Luna is the indie rock band you’ve been looking for, but you wouldn’t know it. I was the youngest person at Luna’s show at The Haunt on Oct. 16. Even though I felt like I was hanging out with my parents’ cool friends, I found a new favorite band. The band was formed 10 years before I was born, but their music is just as good today as it was then.
Luna’s performance at The Haunt had a simple setup, with a vocalist, two guitars, a bassist and a drummer. With few instruments and effects, the band created a dreamy yet grounded sound. The guitarists’ sound was ethereal, yet the bass and drums connected the audience into the world of the almost psychedelic melodies of the guitars. Vocalist Dean Wareham has a clear, soothing, down-to-Earth voice which reminds me of the realness and emotion of Lou Reed in Pale Blue Eyes.
Like the music of Mazzy Star, Luna washes over you. I turned to my friend and told her “I’m dissociating” during the song “Fuzzy Wuzzy,” where the thrumming of the guitars and the constant palpitating bass put me under a spell. Later songs broke this spell with harder rock guitar solos which put me in a state of awe and excitement.
Most of the audience was my age in the 90s, just when Luna was at its most popular. All eyes of the colorful crowd of middle-aged Ithacans were fixed on the stage; as they swayed and smiled, perhaps being transported back in time, I could see the profound impact of this music on these people’s lives. A pony-tailed man in a Yankees hat seemed like he wanted to mosh, an ecstatic woman in a blue cowboy hat danced across all corners of The Haunt and no one was posting on their Snapchat stories — they simply enjoyed the show. Having been to a few Ithaca concerts filled with college students, being in a smaller venue without a pair of Fila sneakers in sight was refreshing.

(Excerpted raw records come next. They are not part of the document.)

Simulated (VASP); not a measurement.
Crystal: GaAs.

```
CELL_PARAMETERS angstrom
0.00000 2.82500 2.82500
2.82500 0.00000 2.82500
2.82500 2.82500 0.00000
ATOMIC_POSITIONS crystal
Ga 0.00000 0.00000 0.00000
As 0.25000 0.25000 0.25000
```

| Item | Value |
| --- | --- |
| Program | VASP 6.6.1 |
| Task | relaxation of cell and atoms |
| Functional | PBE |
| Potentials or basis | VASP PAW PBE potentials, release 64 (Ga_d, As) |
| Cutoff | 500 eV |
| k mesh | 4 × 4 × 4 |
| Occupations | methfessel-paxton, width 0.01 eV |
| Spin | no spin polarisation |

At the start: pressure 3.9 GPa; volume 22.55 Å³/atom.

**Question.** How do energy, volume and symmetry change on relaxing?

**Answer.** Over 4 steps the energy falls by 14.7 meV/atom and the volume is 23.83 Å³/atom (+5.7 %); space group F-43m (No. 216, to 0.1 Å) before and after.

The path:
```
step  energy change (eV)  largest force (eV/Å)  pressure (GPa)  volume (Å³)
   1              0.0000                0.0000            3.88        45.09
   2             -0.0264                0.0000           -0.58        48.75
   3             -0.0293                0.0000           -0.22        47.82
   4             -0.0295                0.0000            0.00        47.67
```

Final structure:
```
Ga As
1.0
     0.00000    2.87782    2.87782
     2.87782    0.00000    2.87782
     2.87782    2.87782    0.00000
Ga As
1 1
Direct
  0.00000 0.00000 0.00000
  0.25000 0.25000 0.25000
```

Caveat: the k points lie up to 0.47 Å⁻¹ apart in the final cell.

If you’re just starting to listen to Luna, like I am, I recommend you begin with their most famous album from 1994, Bewitched. The first song on the album, “California (All the Way),” will transport you to a grungy yet homey basement. “Going Home” made me feel the same way I felt visiting home on fall break for the first time after a breakup; “I love her still,” Wareham sings, “we’re goin’ home.” By the last song on the album, you feel like you’ve been catching up with your best friend from high school. You feel might feel a little sad, but understood.
I didn’t know the band Luna before the concert, but after I saw them live, I added Luna’s music to my most listened-to playlists. Whether you’re walking to class on a rainy day or just chilling in bed thinking after a long day, Luna is there for you.
This article was edited to correct an error regarding an album by a different band also named Luna.